Day 8 Capri and Anacapri

Tuesday, September 10, 2013
Anacapri, Campania, Italy
Still overcast but not as hot or humid. Could be that being on an island, you get more breeze. After a good breakfast - we can get toast here - we set off on our half day tour of the island. First we walked about 250 metres uphill to the Villa San Michele, the home of a famous writer who spent his last years here. He built his villa on the site of an old Roman Villa. Capri has been a place to retire to since the caesars. The house itself was small but the beautiful gardens were extensive and perched right on the cliff edge. Unfortunately, about half way through our visit, Edie was feeling really unwell - a combination of the cold/flu and the heat and the strenuous pace we have had to keep up. So l took her back to the hotel to lie done. We had not been allocated a new room, so with the assistance of Loredana, our tour leader, she was able to go back to the dungeon room until the new room was ready.
 Meanwhile, I went back to join the tour. I was too late to take the chair lift to the highest point on the island, but I wasn't too disappointed as my fear of heights had had a let off. So l spent my free time wandering around Anacapri which was a beautiful village. After everyone had returned we all caught a bus down the Mama Mia road to the town of Capri.
We all walked across the island to some gardens on the other side and had a wonderful view of the offshore islands and the Krupp zig zag pathway. We were then left to our own devises until 1.30. I wandered back through Capri until I reached the town square and then caught the funicular (cable train) down to the Marina Grande and had something to eat and took a few photos. We met up again with the guide who suggested that we could extend the tour (at an extra expense) and go on a boat ride around the island which would take about one hour. Most took the boat ride while the rest were driven back to the respective hotels.

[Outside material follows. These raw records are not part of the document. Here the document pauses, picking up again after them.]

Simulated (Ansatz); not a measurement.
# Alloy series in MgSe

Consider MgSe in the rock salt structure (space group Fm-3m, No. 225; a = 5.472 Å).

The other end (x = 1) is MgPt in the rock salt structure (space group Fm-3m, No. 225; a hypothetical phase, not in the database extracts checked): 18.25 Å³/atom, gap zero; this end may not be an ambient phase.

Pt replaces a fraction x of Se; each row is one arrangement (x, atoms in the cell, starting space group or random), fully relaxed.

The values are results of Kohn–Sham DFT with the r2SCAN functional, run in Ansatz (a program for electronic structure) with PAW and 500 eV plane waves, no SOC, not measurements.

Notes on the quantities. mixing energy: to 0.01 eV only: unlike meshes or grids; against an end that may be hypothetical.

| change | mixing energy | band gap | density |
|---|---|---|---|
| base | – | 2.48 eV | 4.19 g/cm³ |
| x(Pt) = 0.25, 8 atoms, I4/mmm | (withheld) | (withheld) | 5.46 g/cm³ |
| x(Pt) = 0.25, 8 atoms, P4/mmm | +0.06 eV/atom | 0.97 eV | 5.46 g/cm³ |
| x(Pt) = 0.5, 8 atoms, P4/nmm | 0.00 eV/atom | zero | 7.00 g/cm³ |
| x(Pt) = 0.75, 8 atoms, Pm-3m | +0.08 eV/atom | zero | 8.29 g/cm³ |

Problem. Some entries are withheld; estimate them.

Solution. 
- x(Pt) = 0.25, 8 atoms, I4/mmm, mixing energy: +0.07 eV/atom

The island is a single block of limestone, 3.9 miles long by 1.8 miles wide so can easily be circumnavigated by boat in an hour. Once out of the harbour I look back to see the Mama Mia road and our hotel. The Statue of Scugnizzo (a young lad) is waving us welcome ,or is that goodbye. There are numerous caves or grottos at the waterline. They are mainly named for colours. The White Grotto derives its name from clusters of white stalactites which hang from the roof and fringe the entrance. You can get close enough to look into an upper cave to see a stalagmite that resembles a praying madonna. The colour of the Green Grotto and the Blue Grotto is caused by sunlight passing through an underwater cavity and shining through the seawater creating a green or blue reflection that illuminates the cavern. Conditions must be perfect to enter the Blue Grotto, owing to the very small entrance. You get into small boats and lie flat while the boatman pulls the boat through & you have 5 minutes to enjoy it. This was not happening today. I really enjoyed the whole experience.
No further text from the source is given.